Having too much SOA is a bad thing (and what we might do about it)
2010/05/06 in Business-Technology, IT Strategy by peg | No comments
SOA enablement projects (like a lot of IT projects) have a bad name. An initiative that starts as a good idea to create a bit more flexibility in the IT estate often seems to end up mired in its own complexity. The problem is usually too much flexibility, as flexibility creates complexity, and complexity exponentially increases the effort required to manage and deliver the software. Without any solid guidance on how much flexibility to create (and where to create it) most SOA initiatives simply keep creating flexibility until either the project collapses under its own weight, or the projected development work to create all the services exceeds the available CAPEX budget. A little flexility is good, but too much is bad. How can we scope the flexibility, pointing it where it’s most needed while preventing it from becoming a burden?
The challenge with SOA enablement is in determining how much flexibility to build into the IT estate. Some flexibility is good – especially if it’s focused on where the business needs it the most – but too much flexibility is simply another unnecessary cost. The last decade or so is littered with stories of companies who’s SOA initiatives were either brought to an early close or canned as they had consumed all the cash the business was prepared to invest into a major infrastructure project. Finance and telecoms seem particularly prone of creating these gold-plated SOA initiatives. (How many shelf-ware SDFs – service delivery frameworks – do you know of?)

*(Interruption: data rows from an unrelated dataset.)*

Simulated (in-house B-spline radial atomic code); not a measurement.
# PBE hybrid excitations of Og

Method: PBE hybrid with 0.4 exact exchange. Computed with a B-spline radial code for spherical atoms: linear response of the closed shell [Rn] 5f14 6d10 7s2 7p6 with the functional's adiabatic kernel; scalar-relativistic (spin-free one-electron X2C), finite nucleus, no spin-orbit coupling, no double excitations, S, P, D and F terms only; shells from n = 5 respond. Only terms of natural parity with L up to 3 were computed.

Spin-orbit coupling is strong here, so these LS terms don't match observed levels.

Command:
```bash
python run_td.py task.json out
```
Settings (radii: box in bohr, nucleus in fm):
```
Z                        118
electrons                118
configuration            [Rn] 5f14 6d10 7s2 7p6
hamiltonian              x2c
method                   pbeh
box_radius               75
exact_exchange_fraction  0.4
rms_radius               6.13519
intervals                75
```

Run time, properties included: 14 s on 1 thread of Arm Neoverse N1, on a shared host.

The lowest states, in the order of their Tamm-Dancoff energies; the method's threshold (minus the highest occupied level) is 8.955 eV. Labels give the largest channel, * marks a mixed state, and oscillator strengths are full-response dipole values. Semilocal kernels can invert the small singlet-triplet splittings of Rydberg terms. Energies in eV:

The problem seems to be a lack of guidance on how much flexibility to build, or where to put it. We sold the business on the idea that a flexible, service-oriented IT estate would be better then the evil monolithic applications of old, but the details of just how flexible the new estate would be were a little fuzzy. Surely these details can be sorted out in service discovery? And governance should keep service discovery on track! We set ourselves up by over-promising and under-delivering.
This much was clear: the business wanted agility, and agility requires flexibility. As flexibility comes from having more moving parts (services), we figured that creating more moving parts will create more agility. Service discovery rapidly became a process of identifying every bit of (reusable) functionality that we can pack into a service. More is better, or, as the man with the loud shoes says:
Too much is never enough!
Mario Batali
The problem with this approach is that it confuses flexibility and agility. It’s possible to be very flexible without being agile, and vica versa. Think of a formula one car: they’re fast and they’re agile (which is why driving them tends to be a young mans game), and they’re very stiff. Agility comes from keeping the weight down and being prepared to act quickly. This means keeping things simple, ensuring that we have minimum set of moving parts required. They might have an eye for detail, such as nitrogen in the tyres, but unnecessary moving parts that might reduce reliability or performance are eliminated.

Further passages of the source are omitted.